The Worst Ways to Choose a Computer Password

Like most of America, I'd rather worry about online security than change my computer passwords, thanks.

My son Jake came home from college this weekend to watch the Super Bowl with us — I think because he likes my guacamole. The night before the big game, he and I and my husband got to talking about computer passwords. Jake’s a computer science major, and he announced that the best way to choose a password is to pick any three random words out of the dictionary and string them together. (He said this proved it, which it well might, if I understood it.) I announced that that was stupid, because how would you ever remember three random words?

I grew up in the days when you only had to remember two things in life: your street address and your seven-digit phone number (and the first two numbers of that were actually letters). There was no such thing as identity theft, except on The Fugitive. Now I’m expected to memorize — and keep straight — dozens of different passwords that online gatekeepers to my bank, my work email, my home email, my Twitter account, my Amazon one-click account, my primary-care physician’s health portal, etc., etc., etc., decree must be between seven and 10 characters, or must be at least 11 characters, or can be no more than five characters, or must contain at least two letters or can contain no letters or must be all lower-case or must include at least one upper-case letter and the name of one living ex-president.

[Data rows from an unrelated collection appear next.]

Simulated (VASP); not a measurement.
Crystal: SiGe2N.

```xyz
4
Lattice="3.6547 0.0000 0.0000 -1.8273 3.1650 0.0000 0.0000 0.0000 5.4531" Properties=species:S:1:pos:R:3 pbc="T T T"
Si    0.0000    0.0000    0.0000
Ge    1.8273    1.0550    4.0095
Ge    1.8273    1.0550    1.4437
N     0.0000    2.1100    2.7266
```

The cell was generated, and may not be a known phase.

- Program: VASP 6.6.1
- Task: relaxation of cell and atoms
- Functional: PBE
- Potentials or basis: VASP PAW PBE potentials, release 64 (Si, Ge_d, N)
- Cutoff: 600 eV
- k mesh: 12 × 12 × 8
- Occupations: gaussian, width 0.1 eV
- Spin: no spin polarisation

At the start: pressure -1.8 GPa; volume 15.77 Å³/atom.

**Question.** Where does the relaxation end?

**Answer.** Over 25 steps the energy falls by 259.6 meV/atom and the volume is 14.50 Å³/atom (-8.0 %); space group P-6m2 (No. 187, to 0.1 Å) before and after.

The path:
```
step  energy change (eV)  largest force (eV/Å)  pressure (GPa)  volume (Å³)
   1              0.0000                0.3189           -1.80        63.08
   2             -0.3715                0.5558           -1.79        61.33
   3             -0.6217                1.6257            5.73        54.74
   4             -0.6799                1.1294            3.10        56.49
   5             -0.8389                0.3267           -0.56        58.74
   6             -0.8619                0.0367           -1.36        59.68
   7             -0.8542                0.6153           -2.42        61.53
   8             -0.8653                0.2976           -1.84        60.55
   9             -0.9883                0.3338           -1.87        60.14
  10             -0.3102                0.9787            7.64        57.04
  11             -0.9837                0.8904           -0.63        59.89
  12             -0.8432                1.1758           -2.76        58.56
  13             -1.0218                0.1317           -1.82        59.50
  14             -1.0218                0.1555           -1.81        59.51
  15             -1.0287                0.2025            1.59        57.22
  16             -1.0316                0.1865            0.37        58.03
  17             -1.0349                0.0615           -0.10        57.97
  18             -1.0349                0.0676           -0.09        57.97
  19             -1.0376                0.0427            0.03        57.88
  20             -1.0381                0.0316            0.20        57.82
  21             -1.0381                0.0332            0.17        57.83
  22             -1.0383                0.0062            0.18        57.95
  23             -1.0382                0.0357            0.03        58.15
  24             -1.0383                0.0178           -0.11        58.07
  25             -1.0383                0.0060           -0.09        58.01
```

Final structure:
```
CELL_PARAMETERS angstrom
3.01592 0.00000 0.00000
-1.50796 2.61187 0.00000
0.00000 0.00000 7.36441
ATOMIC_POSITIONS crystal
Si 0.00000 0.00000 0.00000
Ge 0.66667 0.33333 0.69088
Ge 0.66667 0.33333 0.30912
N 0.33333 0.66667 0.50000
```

This wouldn’t be so bad if my mind wasn’t already stuffed with a whole bunch of other people’s very important numbers, like both kids’ FAFSA passwords, their SAT results, the amounts of their college loans, their birthdays, their birth weights, and other crap I just can’t seem to forget, like the address of every house I’ve ever lived in, even though I really could use that space for my guacamole recipe.

What makes passwords so hard to me is that you don’t just have to remember them; you have to remember the reason why you chose that password, rather than some other string of letters and numerals. Once you decide that your bank password, for example, will be your first pet’s name plus the first three digits of your current license plate, you have to hang onto that pretty random combination and not get confused into wondering if it was your first pet or your first cat, and was it the first three digits of your license plate or your high-school GPA?

Clearly, anybody who intends to get anything done in this life besides remembering passwords has to come up with a system, which I have. I have three passwords that I use for pretty much everything. Jake is appalled by this. So is my husband Doug, who over the years has concocted an elaborate system for choosing and regularly updating his array of passwords — one that involves, if I have this right, the month, the English Premier League standings and the phases of the moon. He says it’s nearly hack-proof, and he may be right, because he’s never been hacked. But then, neither have I. This survey says most Americans only change their passwords once a year, but 89 percent of us feel secure about our online security. (It also shows that 18-to-24-year-olds reuse passwords more than any other age group.)

I do know there’s nothing so frustrating as trying to view your bank account online and not being able to remember which password you used, then trying one password after another until the bank thinks you’re a hacker and freezes you out, at which point you have to wait and begin the whole process again. Once when this happened, I threw up my hands and let the bank send me a whole new password, which I think was supposed to be temporary but which I kept because the combination of rhyming letters and numbers in it sounds like a pretty little song. I’d sing for you, but then you could hack into my bank account.

Anyway, another recent survey of workers in five different countries, including the U.S., showed that on average, they only use three different passwords in their online lives. Fifty-six percent said they reuse the same passwords for work and personal stuff, and 20 percent share their passwords with fellow workers, which I think is rather nice and comrade-y but which the survey-givers didn’t, since they were studying workplace risk management. The survey also showed that one in every five U.S. workers would sell their work passwords to a third party for as little as $150.

I would never sell any of my three passwords, because then I’d have to learn new ones, and I’m too old for that.

I suppose I could do what Doug does, and keep a regularly updated list of my phases-of-the-moon-and-Premier-League passwords in a file on my computer. But Jake burst out laughing when he heard that, so I’m guessing it’s not a great idea.